There has been no racing action held since the nationwide lockdown. Sure, the IATF made an amendment allowing some non-contact sports to resume. However, there was no mention of motorsport. So, is it permitted in the first place? The Automobile Association of the Philippines (AAP) Motorsport Department has this to say.
Since motorsport is technically a non-contact sport, it is technically allowed. However, don't expect to see any tournaments to restart this year. Because of Joint Administrative Order 2020-0001, any non-contact sport cannot hold any event. According to JAO Part 5, No. 3, “Non-professional sporting events such as tournaments, competitive events, and athletic meets shall not be permitted.”
Be it time trials, grid races, or rallies, the government will not allow any racing competitions to be held while the country is in quarantine. However, you can go to your nearest race track and hone your skills with a few practice laps. In JAO Annex A1, B1, it is stated that “Non-contact sports are allowed to hold practice sessions in medium risk (GCQ) and low risk (MGCQ) areas”.
There are six race tracks in the country, namely Clark International Speedway, Batangas Racing Circuit, Tarlac Circuit Hill, Carmona Racing Circuit, Palawan International Circuit, and City Kart Racing in Circuit Makati. Among the tracks mentioned, there are two located in GCQ areas. These race tracks are Batangas Racing Circuit and City Kart Racing. The rest are in MGCQ areas.

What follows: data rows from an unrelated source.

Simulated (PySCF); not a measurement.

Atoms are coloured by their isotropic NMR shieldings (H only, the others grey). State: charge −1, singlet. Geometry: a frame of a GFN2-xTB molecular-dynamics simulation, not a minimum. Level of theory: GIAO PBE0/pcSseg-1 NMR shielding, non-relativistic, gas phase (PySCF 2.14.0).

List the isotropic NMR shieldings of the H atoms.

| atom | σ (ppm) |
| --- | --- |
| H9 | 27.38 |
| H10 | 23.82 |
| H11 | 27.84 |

But just because practice sessions are allowed on circuits, you cannot bring a whole group of people to the track with you. In GCQ areas, there cannot be more than five people in the facility during the sessions. As for MGCQ areas, up to 10 people are allowed. Also, anyone under the age of 21 or over the age of 60 will not be allowed to participate in practices. People with pre-existing heart or lung conditions are not allowed as well.
At the moment, it is unlikely that there will be any motorsport event within the next couple of months. But if it's any consolation, some of us can get back to the racetracks to practice. That said, the AAP Motorsport Division is asking the government to give racing an exemption from the JAO guidelines. For instance, they argue that racing is one of the first sporting events to resume this year; just look at Formula 1 and NASCAR. It's a valid point, but it's up to the government to approve AAP's appeal to allow racing in the country again.